Rui Fan <1996fan...@gmail.com> 于2023年12月25日周一 19:11写道:

> Hi Zakelly,
>
> Thank you for driving this proposal!
>
> Overall good for me. I have some questions about these names.
>
> 1. How about execution.checkpointing.storage.type instead of
> execution.checkpointing.storage?
>
> It's similar to state.backend.type.
>
> 2. How about execution.checkpointing.local-copy.enabled instead of
> execution.checkpointing.local-copy?
>
> You added a new option: execution.checkpointing.local-copy.dir.
> IIUC, one option name shouldn't be the prefix of other options.
> If you add a new option execution.checkpointing.local-copy,
> flink CI will fail directly.
>
> 3. execution.checkpointing.savepoint.dir is a little weird.
>
> For old options: state.savepoints.dir and state.checkpoints.dir,
> the savepoint and checkpoint are the same level. It means
> it's a checkpoint or savepoint.
>
> The new option execution.checkpointing.dir is fine for me.
> However, execution.checkpointing.savepoint.dir is a little weird.
> I don't know which name is better now. Let us think about it more.
>
> 4. How about execution.recovery.claim-mode instead of
> execution.recovery.mode?
>
> The meaning of mode is too broad. The claim-mode may
> be more accurate for users.
>
> WDYT?
>
> Best,
> Rui
>
> On Mon, Dec 25, 2023 at 5:14 PM Zakelly Lan  wrote:
>
> > Hi devs,
> >
> > I'd like to start a discussion on FLIP-406: Reorganize State &
> > Checkpointing & Recovery Configuration[1].
> >
> > Currently, the configuration options pertaining to checkpointing,
> recovery,
> > and state management are primarily grouped under the following prefixes:
> >
> >- state.backend.* : configurations related to state accessing and
> >checkpointing, as well as specific options for individual state
> backends
> >- execution.checkpointing.* : configurations associated with
> checkpoint
> >execution and recovery
> >- execution.savepoint.*: configurations for recovery from savepoint
> >
> > In addition, there are several individual options such as '
> > *state.checkpoint-storage*' and '*state.checkpoints.dir*' that fall
> outside
> > of these prefixes. The current arrangement of these options, which span
> > multiple modules, is somewhat haphazard and lacks a systematic structure.
> > For example, the options under the '*CheckpointingOptions*' and '
> > *ExecutionCheckpointingOptions*' are related and have no clear boundaries
> > from the user's perspective, but there is no unified prefix for them.
> With
> > the upcoming release of Flink 2.0, we have an excellent opportunity to
> > overhaul and restructure the configurations related to checkpointing,
> > recovery, and state management. This FLIP proposes to reorganize these
> > settings, making it more coherent by module, which would significantly
> > lower the barriers for understanding and reduce the development costs
> > moving forward.
> >
> > Looking forward to hearing from you!
> >
> > [1]
> >
> https://cwiki.apache.org/confluence/pages/viewpage.action?pageId=284789560
> >
> > Best,
> > Zakelly
> >
>


Re: [DISCUSS] FLIP-406: Reorganize State & Checkpointing & Recovery Configuration

2023-12-25 Thread Zakelly Lan
Hi Rui Fan and Junrui,

Thanks for the reminder! I agree to change the
'execution.checkpointing.local-copy' to
'execution.checkpointing.local-copy.enabled'.

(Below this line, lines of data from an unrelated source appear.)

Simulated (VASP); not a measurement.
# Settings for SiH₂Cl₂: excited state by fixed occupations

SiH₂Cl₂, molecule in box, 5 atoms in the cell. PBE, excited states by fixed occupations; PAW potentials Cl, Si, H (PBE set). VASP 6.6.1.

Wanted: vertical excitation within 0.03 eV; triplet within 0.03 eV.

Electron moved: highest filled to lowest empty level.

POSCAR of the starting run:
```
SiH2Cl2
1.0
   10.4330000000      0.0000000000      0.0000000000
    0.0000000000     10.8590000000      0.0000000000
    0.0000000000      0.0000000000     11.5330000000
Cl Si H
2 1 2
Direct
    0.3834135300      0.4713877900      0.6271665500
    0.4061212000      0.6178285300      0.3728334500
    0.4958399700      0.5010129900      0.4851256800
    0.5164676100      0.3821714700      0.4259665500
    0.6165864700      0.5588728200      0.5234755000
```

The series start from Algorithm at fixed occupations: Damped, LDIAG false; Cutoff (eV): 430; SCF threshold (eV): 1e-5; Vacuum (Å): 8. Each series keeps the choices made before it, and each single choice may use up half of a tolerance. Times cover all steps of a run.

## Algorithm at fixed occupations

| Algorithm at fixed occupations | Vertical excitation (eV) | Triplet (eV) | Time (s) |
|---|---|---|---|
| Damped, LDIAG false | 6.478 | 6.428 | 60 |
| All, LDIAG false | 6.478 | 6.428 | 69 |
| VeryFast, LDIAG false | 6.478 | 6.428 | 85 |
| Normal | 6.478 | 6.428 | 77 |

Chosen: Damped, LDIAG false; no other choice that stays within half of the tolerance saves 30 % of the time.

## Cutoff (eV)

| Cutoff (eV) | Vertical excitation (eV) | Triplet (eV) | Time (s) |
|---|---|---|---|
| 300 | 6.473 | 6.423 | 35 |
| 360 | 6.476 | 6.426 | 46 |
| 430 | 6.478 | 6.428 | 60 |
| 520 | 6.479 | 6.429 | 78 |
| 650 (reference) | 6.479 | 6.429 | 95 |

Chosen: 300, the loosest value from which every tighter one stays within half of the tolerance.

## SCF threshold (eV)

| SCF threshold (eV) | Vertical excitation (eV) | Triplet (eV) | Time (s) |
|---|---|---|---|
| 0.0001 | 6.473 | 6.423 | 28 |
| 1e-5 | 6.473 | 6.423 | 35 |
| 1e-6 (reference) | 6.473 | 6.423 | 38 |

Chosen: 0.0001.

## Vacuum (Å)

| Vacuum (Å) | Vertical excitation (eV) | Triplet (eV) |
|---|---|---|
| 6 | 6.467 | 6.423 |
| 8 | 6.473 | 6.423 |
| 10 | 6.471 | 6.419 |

And for other suggestions Rui proposed:

1. How about execution.checkpointing.storage.type instead
> of execution.checkpointing.storage?


Ah, I missed something here. Actually I suggest we could merge the current
'state.checkpoints.dir' and 'state.checkpoint-storage' into one URI
configuration named 'execution.checkpointing.dir'. WDYT?

3. execution.checkpointing.savepoint.dir is a little weird.
>

Yes, I think it is better to make 'savepoint' and 'checkpoint' the same
level. But I'm not so sure since there is only one savepoint-related
option. Maybe someone else could share some thoughts here.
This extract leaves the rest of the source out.